Oh, yes, I see what you mean, Jirish. It explains why imitators of glamour don’t come off as glamorous–they re no longer “other.”
Thank you Cheryl for this great article. I now must check out this book! And I never knew that Diana Dors was married to Richard Dawson thanks for making her name a link. Have a great weekend!
Thanks for the fun fact! I intend to test it out on trivia demon I know!
Cheryl:
Thanks for the great review! Another interesting book I’ll have to read.
I think you’ll like it.
At the name of Diana Dors, my trivia-stuffed memory produced this (collected on a playground by Iona and Peter Opie):
Diana Dors lost her drawers.
Won’t you kindly lend her yours?
A treasure, that one!
Wonderful review, my fingers were reaching for my credit card before I was half way through reading it. I’m enjoying pondering the difference between glamour and elegance. Is it that the elegant woman knows when to stop, but the glamorous woman doesn’t, or doesn’t care? Or, to put it more positively, the glamorous woman will take more risks. She breaks through. Glamour does require discernment, I’m sure.
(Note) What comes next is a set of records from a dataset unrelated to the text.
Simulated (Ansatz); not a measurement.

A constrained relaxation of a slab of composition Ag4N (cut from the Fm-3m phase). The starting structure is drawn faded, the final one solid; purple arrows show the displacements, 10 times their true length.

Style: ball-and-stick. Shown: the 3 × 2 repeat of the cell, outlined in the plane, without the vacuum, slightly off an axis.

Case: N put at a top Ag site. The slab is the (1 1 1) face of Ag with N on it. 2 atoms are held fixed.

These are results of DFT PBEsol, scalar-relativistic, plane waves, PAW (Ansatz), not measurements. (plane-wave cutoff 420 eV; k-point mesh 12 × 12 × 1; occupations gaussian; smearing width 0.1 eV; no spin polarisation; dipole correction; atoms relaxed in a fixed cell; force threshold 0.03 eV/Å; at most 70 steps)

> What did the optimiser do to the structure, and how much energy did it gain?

I like your thought process – elegance is about restraint, while glamour lives freely.
Yes, well put. Cate Blanchett turned up to a red carpet event in Australia a while back in a dress made of crocheted squares – you know those black edged things that women used to sew together to make rugs? ‘Granny squares’, so-called. Anything less glamorous could not be imagined. Personally I thought CB pulled it off and looked great. Others might disagree, but you have to admire her daring. Is it glamorous? Have a look at
http://www.dailymail.co.uk/tvshowbiz/article-1214102/Cate-Blanchett-looks-proper-red-carpet-knitwit-crocheted-blanket.html
I think these celebrities get so caught up in the drive for “differentness” that they take it too far. Glamour may include an element of “otherness”, but “other” doesn’t automatically equal “glamorous”. I think her outfit looks just plain silly. Although I must admit, there was almost certainly no one else there wearing the same dress!
Yes, well, it was a departure for CB, who, in any case is not a celebrity in the sense of being a person who exists only on the red carpet. At the moment she is artistic co-director of the Sydney Theatre Company, and she has several children. But I’m sure you are right; celebrities are always looking for difference, and so they end up all looking the same!
Oh, my. Not sure what to call that–but glamorous it is not!
No. Spunky maybe?!
I get endless pleasure out of trying to understand these subtle differences–and I see that you do, too. Risk, yes!
If you Google “elegant”, you find much use of the words “simple” and “refined”. “Glamorous”, on the other hand, yields such words as “exciting” or “strange”–even “illusory”. I think glamour includes an element of overt sensuality, whereas elegance is more restrained. There may be fire beneath the ice, but you don’t see it at first glance. Glamour, however, puts it right in your face. I also think there is a suggestion that glamour is a created phenomenon that is largely the result of the clothes, makeup, accessories, etc, hence the illusory angle. Elegance, on the other hand, is much more inherent to the person regardless of the surface ornamentation or lack thereof. Glamour demands more; elegance requires less. Glamour shouts; elegance, if it does not exactly whisper, speaks in a well-modulated voice that is never strident or harsh.
Nice!
There are such interesting and subtle differences between the concepts of elegance and glamour. And it is fun to contemplate everyone’s insights. Is it that elegance is “observed” and glamour “created”? Elegance seems to be intrinsic to the object, and when it’s a person that is elegant, doesn’t it seem that we think of the person as an object? Grace Kelly was wonderful, but her elegance made her seem like some goddess- aloof, not quite real or part of the same species as the rest of us. More like Helen of Troy, a miracle of nature.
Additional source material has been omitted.